He managed to prepare small single crystals and, with remarkable perseverance, convinced his colleagues at Bell Telephone Laboratories to test transistors fabricated from them. The results were dramatic improvements in transistor stability and reproducibility. Gordon Teal was born January 10, 1907, in Dallas, Texas. He graduated from high school with the highest scholastic average in Dallas and went on to earn a bachelor’s degree in physics and chemistry from Baylor University and a doctorate in physical chemistry from Brown University.
While a student at Brown, Gordon studied germanium, an exotic material that fascinated him, partly because of its “uselessness.” In 1930, he joined Bell Telephone Laboratories, where his early assignment involved materials for television components, and, during World War II, high-performance rectifiers for radar systems. Working near the transistor development group at Bell Labs, Gordon soon recognized the significance of the transistor, which would also give him an opportunity to work with his favorite element, germanium. Initially his appeals for using single crystals of germanium for transistor fabrication were met with little interest.
Eventually, however, he convinced his supervisors to allow him to work on the growth of single crystals, but only after normal working hours. Because of a shortage of laboratory space, Gordon and his colleague, John Little, had to mount their crystal-growing equipment on wheels so it could be rolled into a closet when they finished their experiments each night. Crystals grown in the Teal-Little “puller” dramatically improved electronic properties in comparison with conventional polycrystalline crystals.

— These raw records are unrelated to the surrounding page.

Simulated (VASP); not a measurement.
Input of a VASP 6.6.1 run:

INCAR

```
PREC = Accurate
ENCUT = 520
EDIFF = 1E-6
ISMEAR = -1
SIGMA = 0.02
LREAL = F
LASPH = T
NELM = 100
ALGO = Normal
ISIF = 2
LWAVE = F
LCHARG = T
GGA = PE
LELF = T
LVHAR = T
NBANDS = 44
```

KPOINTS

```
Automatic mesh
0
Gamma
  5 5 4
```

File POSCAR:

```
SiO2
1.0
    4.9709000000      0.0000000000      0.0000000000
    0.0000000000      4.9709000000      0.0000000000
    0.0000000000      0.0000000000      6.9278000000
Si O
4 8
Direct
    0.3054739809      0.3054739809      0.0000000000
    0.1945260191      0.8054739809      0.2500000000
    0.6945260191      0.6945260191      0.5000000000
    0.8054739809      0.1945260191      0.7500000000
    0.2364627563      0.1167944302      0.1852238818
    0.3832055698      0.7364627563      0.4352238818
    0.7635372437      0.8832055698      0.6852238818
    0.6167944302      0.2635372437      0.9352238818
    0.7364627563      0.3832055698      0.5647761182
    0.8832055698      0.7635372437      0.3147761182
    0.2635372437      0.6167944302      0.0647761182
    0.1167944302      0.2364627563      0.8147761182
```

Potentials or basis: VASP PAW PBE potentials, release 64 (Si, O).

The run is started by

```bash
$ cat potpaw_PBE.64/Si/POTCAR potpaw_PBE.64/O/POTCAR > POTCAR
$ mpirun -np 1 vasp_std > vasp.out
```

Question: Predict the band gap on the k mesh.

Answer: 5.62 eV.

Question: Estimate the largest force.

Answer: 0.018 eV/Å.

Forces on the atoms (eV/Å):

The absence of grain boundaries decreased the trapping of charge carriers, and the single-crystal growth process itself further purified the germanium. After the demonstration of enhanced performance and reproducibility in transistors fabricated from single crystals, Bell Labs established an entire group devoted to growing semiconductor crystals. Gordon and another colleague, Morgan Sparks, later developed the double-doping technique that led to the creation of the junction transistor. In 1952, Gordon returned to Texas as director of the first research department at Texas Instruments (TI), where he assembled a group of talented scientists and engineers to work toward the development of silicon transistors.
At the time it was generally recognized throughout the infant semiconductor industry that silicon would be a superior material to germanium for transistors. Unfortunately, silicon crystals were difficult to grow, but Gordon’s perseverance paid off again, and the group succeeded in producing them. Gordon announced the breakthrough at the 1954 meeting of the Institute of Radio Engineers in Dayton, Ohio, where he demonstrated the superior temperature tolerance of silicon transistors by dunking the amplifier of a record player in hot oil.
The commercial silicon transistor was a milestone in the growth of TI and the semiconductor industry. In 1965 Gordon took a two-year leave of absence from TI to become the first director of the Institute of Materials Research in the National Bureau of Standards. Afterwards he returned to TI and served as vice president and chief scientist for corporate development until his retirement in 1972. Gordon received many awards and honors for his accomplishments. The Patent, Trademark, and Copyright Institute named him Inventor of the Year for 1966.
Two years later, he received the IEEE Medal of Honor, and a year after that, in 1969, he was elected to the National Academy of Engineering “For essential contributions to the development of the semiconductor and electronic industries.” The American Chemical Society honored him with its Award for Creative Invention in 1970, and in 1984, he received the IEEE Centennial Award. Gordon met his future wife, Lyda Louise Smith, while he was an undergraduate at Baylor, and they were married in New York in 1931.
Gordon and Lyda had three sons, Robert, Donald, and Stephen. The Teals were active in civic and cultural organizations. Gordon was on the board of directors of the Dallas Museum of Contemporary Art and the Texas Fine Arts Association. His family remembers him for his devotion to them, his loyalty to friends, and his kindness and sense of humor. The world of electronics will remember him for his pioneering contributions to the growth of the semiconductor industry.